Reputation: 307
I am using the code below to get any free journal pdfs from pubmed. It does downloadload something that when I look at it, just consists of the number 1.. Any ideas on where I am going wrong? Thank you
import metapub
from urllib.request import urlretrieve
import textract
from pathlib import Path
another_path='/content/Articles/'
pmid_list=['35566889','33538053', '30848212']

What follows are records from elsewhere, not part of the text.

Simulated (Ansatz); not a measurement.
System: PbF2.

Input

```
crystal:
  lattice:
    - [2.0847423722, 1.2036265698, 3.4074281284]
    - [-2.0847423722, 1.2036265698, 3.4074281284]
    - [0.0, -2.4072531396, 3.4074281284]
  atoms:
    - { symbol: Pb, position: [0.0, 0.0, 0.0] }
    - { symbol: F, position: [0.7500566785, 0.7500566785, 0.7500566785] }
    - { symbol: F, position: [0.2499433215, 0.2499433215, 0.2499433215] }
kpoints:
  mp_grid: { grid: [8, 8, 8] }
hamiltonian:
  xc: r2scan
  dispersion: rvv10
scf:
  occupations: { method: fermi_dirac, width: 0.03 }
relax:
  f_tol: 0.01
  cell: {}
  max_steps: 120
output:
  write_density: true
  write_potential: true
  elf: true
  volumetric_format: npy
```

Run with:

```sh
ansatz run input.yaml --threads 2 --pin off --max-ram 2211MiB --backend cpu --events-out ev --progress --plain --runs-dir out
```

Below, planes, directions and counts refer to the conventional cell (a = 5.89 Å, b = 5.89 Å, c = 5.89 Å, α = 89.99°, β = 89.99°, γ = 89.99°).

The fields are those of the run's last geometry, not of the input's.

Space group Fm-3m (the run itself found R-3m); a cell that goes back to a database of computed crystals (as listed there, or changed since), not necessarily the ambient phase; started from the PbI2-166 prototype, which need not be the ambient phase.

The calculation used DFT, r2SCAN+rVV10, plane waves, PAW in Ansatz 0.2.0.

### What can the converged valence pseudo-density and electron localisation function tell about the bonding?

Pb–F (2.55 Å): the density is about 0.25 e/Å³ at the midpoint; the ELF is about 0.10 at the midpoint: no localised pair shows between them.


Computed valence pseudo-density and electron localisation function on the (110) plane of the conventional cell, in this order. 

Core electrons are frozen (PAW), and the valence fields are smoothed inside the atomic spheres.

for i in range(len(pmid_list)):
query=pmid_list[i]
#for ind in pmid_df.index:
# query= pmid_df['PMID'][ind]
url = metapub.FindIt(query).url
try:
urlretrieve(url)
file_name = query
out_file = another_path + file_name
with open(out_file, "w") as textfile:
textfile.write(textract.process(out_file,extension='pdf',method='pdftotext',encoding="utf_8",
))
except:
continue
Upvotes: 0
Views: 300
Reputation: 143032
I see two mistakes.
First: urlretrieve(url)
saves data in temporary file with random filename - so you can't access it because you don't know its filename. You should use second parameter to save it with own filename.
urlretrieve(url, file_name)
Second: you use the same out_file
to process file (process(out_file)
) and write result (open(out_file, 'w')
) - but first you use open()
which deletes all content in file and later it will process empty file. You should first process file and later open it for writing.
data = textract.process(out_file, extension='pdf', method='pdftotext', encoding="utf_8")
with open(out_file, "wb") as textfile: # save bytes
textfile.write(data)
or you should write result with different name (i.e with extension .txt
)`
Full working example with other small changes
import os
from urllib.request import urlretrieve
import metapub
import textract
#another_path = '/content/Articles/'
another_path = './'
pmid_list = ['35566889','33538053', '30848212']
for query in pmid_list:
print('query:', query)
url = metapub.FindIt(query).url
print('url:', url)
if url:
try:
out_file = os.path.join(another_path, query)
print('out_file:', out_file)
print('... downloading')
urlretrieve(url, out_file + '.pdf')
print('... processing')
data = textract.process(out_file + '.pdf', extension='pdf', method='pdftotext', encoding="utf_8")
print('... saving')
with open(out_file + '.txt', "wb") as textfile: # save bytes
textfile.write(data)
print('... OK')
except Exception as ex:
print('Exception:', ex)
Upvotes: 1